7-8

Friday, September 20, 2013

The Superior State


U P P E R   P E N I N S U L A   O C T O B E R   2 - 4

The seventh and eighth grade will voyage toward points north in early October for academic work, exercise, and community building in a beautiful Great Lakes setting.

We will leave for the Upper Peninsula at lunchtime on Wednesday, October 2, and will return by dinnertime on Friday, October 4. Your children should come to school as always for collection at 8:45 on Wednesday morning; we will have our morning of school before leaving at lunch. Be sure to pack a lunch that doesn’t need to be heated up in the microwave.

Rachel Goldberg, director of camps and extended learning, will also chaperone the trip.

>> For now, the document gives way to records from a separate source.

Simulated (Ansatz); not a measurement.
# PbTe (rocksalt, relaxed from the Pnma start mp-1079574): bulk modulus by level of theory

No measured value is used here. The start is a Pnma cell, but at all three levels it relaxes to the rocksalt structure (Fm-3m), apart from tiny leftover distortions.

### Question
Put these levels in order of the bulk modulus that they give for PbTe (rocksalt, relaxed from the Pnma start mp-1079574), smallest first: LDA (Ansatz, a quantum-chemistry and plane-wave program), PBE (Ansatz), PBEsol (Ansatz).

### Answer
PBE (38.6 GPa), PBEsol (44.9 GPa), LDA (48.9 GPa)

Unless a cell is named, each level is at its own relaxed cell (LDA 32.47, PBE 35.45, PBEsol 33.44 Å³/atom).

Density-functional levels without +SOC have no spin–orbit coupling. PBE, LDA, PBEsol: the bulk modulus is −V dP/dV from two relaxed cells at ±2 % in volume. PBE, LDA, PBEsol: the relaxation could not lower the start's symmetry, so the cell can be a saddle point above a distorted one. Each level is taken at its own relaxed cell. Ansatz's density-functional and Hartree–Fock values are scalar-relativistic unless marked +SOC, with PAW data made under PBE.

We will be staying at a house located in Gros Cap, a small not-quite-village just west of St. Ignace, about five miles from the Mackinac Bridge. The drive from Ann Arbor will take about four-and-a-half hours. The house property is a wooded lot on the shore of Lake Michigan. The kids will have the option of sleeping indoors or pitching tents on the property in view of the house. I will assign groups for tents; the kids will also have the option of sleeping alone in a tent instead of with a group. Rachel will be staying indoors and I will sleep outside.

Our activities on the trip will be threefold.

First, we will travel to three locations within an hour’s drive for some physical activity: Tahquamenon Falls, the North Country Trail in Hiawatha National Forest, and Lake Michigan Dunes. We may also visit Whitefish Point and Les Cheneaux Islands, depending on time and inspiration. We will not travel to Mackinac Island on this trip.

Second, we will engage in some community-building work. This aspect of the trip will include conversational sessions, led by Rachel and me, opening up our health curriculum, in a setting that will allow us to take our time and remain free of the distractions and tumult of the average school day. In addition, we will undertake the organic collaboration required when fourteen people have to cook for themselves and clean up after themselves.

Third, we will touch upon the Explorers of the World curriculum through reading, writing, and sketching about the rich history of the Straits of Mackinac. Our material will be taken from the great Civil War historian Bruce Catton’s book Michigan. Catton grew up in Benzie County and pulled some of this excellent book from his memoir, Waiting for the Morning Train. We will take in the lakeshore setting for some bonfire-and-storytelling sessions as we consider the meeting point of cultures that occurred at that site in the 1600s.

The house is being graciously offered for our trip by my parents, William and Sheila Sikkenga. You better believe we’ll be taking good care of it.